It's the ftrace filter parser and execution engine.

I.e. we first parse the filter expression when setting up a seccomp 
context. Each syscall has the following attributes:

 on                # enabled unconditionally
 off               # disabled unconditionally
 filtered

In the filtered case, the filter can be simple:

	"fd == 0"

To restrict sys_write() to a single fd (but still allow sys_read() 
from other fds).

Or as complex as:

	(fd == 4 || fd == 5) && (buf == 0x12340000) && (size <= 4096)

To restrict IO to two specific fds and to restrict output to a 
specific memory address and to restrict size to 4K or smaller.

This is how the filter engine works: we parse the string and save it 
into a binay expression structure (cache) that can later on be run 
by the engine in a pretty fast way. (without any string parsing or 
formatting overhead in the validation fastpath)

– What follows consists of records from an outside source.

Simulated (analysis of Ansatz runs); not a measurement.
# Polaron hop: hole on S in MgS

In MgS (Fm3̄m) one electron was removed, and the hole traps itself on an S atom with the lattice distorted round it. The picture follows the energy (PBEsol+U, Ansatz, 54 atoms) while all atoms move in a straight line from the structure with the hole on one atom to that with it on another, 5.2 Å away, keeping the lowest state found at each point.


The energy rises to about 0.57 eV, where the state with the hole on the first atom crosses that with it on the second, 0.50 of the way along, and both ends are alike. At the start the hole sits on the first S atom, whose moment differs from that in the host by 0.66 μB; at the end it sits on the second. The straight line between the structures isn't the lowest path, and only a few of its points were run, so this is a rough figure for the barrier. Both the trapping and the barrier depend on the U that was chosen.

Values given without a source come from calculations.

The filter is thus evaluated in the sandbox task's context, without 
the need for any context-switching. It's very, very fast. It is i 
think faster than LSM rules, and it is also atomic and lockless (RCU 
based).

> In general, I believe that ftrace based solutions cannot safely 
> validate arguments which are in user-space memory when multiple 
> threads could be racing to change the memory between ftrace and 
> the eventual copy_from_user. Because of this, many useful 
> arguments (such as the sockaddr to connect, the filename to open 
> etc) are out of reach. LSM hooks appear to be the best way to 
> impose limits in such cases. (Which we are also experimenting 
> with).

That assessment is incorrect, there's no difference between safety 
here really.

LSM cannot magically inspect user-space memory either when multiple 
threads may access it. The point would be to define filters for 
system call _arguments_, which are inherently thread-local and safe.

> However, such a parser could be very useful in one particular 
> case: socketcall on IA32. Allowing recvmsg and sendmsg, but not 
> socket, connect etc is certainly something that we would be 
> interested in.

There are two problems with the bitmap scheme, which i also 
suggested in a previous thread but then found it to be lacking:

1) enumeration: you define a bitmap. That will be problematic 
   between compat and native 64-bit (both have different syscall 
   vectors).

2) flexibility. It's an on/off selection per syscall. With the 
   filter we have on, off, or filtered. That's a _whole_ lot more 
   flexible.

The filter expression based solution does not suffer from this: it 
is string enumerated. "sys_read" means that syscall, and we could 
specify whether it's the compat or the native one.

	Ingo